This has been proven with the latest case to spark attention, Walkers Snack Foods v Revenue and Customs Commissioners, asking if miniature Poppadoms are indeed that or instead just crisps.
While the debate of the VAT liability of a cake may seem trivial and over-egged, the outcome of such a decision could pose a large commercial risk to any business.
By default, most goods sold in the UK are liable to 20% VAT, with the exception of the food and beverages market, in which the VAT zero rate (0%) is available for certain goods. There are of course legal guidelines as to which goods are eligible for the zero rate but, as is common place with tax law, there are grey areas, which can create issues for businesses, when the current VAT treatments of their products is challenged.
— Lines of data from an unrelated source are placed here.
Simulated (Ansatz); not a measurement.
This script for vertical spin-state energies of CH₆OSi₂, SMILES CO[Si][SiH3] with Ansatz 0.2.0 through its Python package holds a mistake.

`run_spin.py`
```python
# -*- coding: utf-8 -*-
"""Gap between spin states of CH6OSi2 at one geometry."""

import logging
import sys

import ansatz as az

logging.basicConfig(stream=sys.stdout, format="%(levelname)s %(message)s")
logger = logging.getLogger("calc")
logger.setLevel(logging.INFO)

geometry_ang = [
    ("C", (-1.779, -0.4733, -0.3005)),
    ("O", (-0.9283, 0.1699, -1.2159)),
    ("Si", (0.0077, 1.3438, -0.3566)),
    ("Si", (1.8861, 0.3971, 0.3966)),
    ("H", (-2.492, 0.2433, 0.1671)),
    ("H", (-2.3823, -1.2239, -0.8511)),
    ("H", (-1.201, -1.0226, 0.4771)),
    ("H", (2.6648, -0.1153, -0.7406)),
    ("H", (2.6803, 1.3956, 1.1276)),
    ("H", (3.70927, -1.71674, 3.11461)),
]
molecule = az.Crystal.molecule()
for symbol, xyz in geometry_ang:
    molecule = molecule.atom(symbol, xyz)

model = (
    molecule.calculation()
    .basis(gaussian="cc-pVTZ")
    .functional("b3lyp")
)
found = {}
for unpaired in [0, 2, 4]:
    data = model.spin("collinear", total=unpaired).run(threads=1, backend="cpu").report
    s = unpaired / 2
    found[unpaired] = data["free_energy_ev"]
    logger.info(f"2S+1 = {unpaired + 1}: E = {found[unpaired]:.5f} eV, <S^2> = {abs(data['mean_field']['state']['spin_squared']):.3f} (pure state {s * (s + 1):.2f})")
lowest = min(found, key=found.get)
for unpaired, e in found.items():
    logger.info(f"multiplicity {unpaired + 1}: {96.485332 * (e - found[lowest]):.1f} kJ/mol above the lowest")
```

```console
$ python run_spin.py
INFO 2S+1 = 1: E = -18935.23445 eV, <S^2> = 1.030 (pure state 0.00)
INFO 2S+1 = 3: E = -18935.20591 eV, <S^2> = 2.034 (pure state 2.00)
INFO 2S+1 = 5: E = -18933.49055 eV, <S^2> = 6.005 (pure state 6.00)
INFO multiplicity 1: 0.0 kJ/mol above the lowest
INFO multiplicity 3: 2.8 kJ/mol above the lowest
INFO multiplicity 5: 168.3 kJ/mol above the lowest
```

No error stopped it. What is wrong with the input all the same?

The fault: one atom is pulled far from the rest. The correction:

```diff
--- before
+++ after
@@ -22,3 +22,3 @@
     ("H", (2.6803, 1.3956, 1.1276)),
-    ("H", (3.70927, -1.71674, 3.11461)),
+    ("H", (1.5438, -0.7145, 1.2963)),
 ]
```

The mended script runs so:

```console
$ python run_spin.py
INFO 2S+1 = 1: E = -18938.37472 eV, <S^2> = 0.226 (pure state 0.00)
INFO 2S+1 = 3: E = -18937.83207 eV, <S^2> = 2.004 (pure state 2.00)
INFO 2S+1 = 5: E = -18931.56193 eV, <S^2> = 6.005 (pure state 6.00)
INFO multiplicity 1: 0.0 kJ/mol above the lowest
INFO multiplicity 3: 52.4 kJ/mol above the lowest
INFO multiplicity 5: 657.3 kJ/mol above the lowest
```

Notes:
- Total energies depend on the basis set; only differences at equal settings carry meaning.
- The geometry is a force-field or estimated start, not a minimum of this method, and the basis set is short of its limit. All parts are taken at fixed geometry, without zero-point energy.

Where a product is being sold at the zero rate, but is challenged by HMRC, the result may be 1/6th of the revenue due as VAT on said products. For many businesses, this 1/6th carving-out would represent significant erosion of its profit margin.
Conversely, where a business is incorrectly selling foodstuffs at the default rate of 20%, this represents a huge opportunity missed, not just again in potential profit margins, but also in their ability to price competitively.
The challenges with the VAT rules for eaten food extend also to drinks and beverages.
The definition of drinks vs beverages can be a very blurred line - as demonstrated in Innate-Essence Ltd (t/a The Turmeric Co) vs HMRC.
In this case the business were producing a ‘shot’ of unpasteurised turmeric and ginger. They were 60ml each and whilst the business asserted that they were a foodstuff (and therefore zero-rated) this approach was challenged by HMRC.
After much discussion the case was eventually decided in favour of the appellant and zero-rating treatment could be applied. The reasoning being that whilst the product is indeed a drinkable liquid it is not designed to slake the thirst. The tribunal also considered if, for example, the product might be offered to an unexpected guest!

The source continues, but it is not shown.